World court set to rule on Iran’s frozen billions
THE HAGUE: The International Court of Justice will give its decision on a bid by Iran to recover $2 billion in frozen assets that the United States says must be paid to victims of attacks.
The case threatens to cause further bad blood after a decision in October when The Hague-based tribunal ordered Washington to lift nuclearrelated sanctions on humanitarian goods for Iran.
Tensions between Tehran and Washington are already high around the 40th anniversary of the Iranian revolution and a Middle East meeting in Warsaw where the United States aims to pile pressure on Iran.
The US Supreme Court ruled in 2016 that Iran must give the cash to survivors and relatives of victims of attacks blamed on Tehran, including the 1983 bombing of a US Marine barracks in Beirut.
Iran said the US decision to freeze the funds breached 1955 Treaty of Amity with the United States, an agreement signed before Iran’s 1979 Islamic Revolution severed relations between the countries.
The United States announced after the sanctions case that it was immediately pulling out of the Treaty of Amity.
At the last hearing on Iran’s funds appeal in October at The Haguebased tribunal, Washington said Iran has “unclean hands” and that should disqualify the case from being heard.
The court will now rule on the “preliminary objections” of the United States to Iran’s case, it said in a statement.

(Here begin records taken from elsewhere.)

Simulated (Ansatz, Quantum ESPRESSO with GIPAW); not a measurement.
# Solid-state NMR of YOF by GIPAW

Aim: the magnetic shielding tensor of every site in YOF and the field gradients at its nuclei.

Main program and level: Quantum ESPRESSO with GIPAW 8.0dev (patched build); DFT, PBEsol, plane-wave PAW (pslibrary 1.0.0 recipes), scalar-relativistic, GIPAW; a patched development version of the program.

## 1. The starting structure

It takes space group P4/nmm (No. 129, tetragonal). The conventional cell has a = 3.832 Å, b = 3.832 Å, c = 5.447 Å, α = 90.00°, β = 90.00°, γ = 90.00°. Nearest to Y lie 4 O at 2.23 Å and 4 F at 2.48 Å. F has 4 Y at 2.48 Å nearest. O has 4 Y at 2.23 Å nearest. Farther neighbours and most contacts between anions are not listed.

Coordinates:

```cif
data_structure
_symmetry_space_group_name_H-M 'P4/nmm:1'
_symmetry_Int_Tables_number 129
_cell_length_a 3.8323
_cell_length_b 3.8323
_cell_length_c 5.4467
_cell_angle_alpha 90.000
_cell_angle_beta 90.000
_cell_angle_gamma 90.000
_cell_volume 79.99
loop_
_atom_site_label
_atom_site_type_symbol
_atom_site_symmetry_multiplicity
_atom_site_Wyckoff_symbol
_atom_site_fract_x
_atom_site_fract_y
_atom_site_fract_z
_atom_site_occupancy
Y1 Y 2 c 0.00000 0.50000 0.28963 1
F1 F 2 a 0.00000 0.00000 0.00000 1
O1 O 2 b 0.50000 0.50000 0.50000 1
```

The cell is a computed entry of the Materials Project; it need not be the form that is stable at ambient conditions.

The ICJ is the top court of the United Nations and was set up after World War II to resolve disputes between member states. Its rulings are binding and cannot be appealed, but it has no means of enforcing them.
Relations between Washington and Tehran have been strained since President Donald Trump’s decision last year to pull out of a “terrible” international nuclear deal with Iran and reimpose sanctions.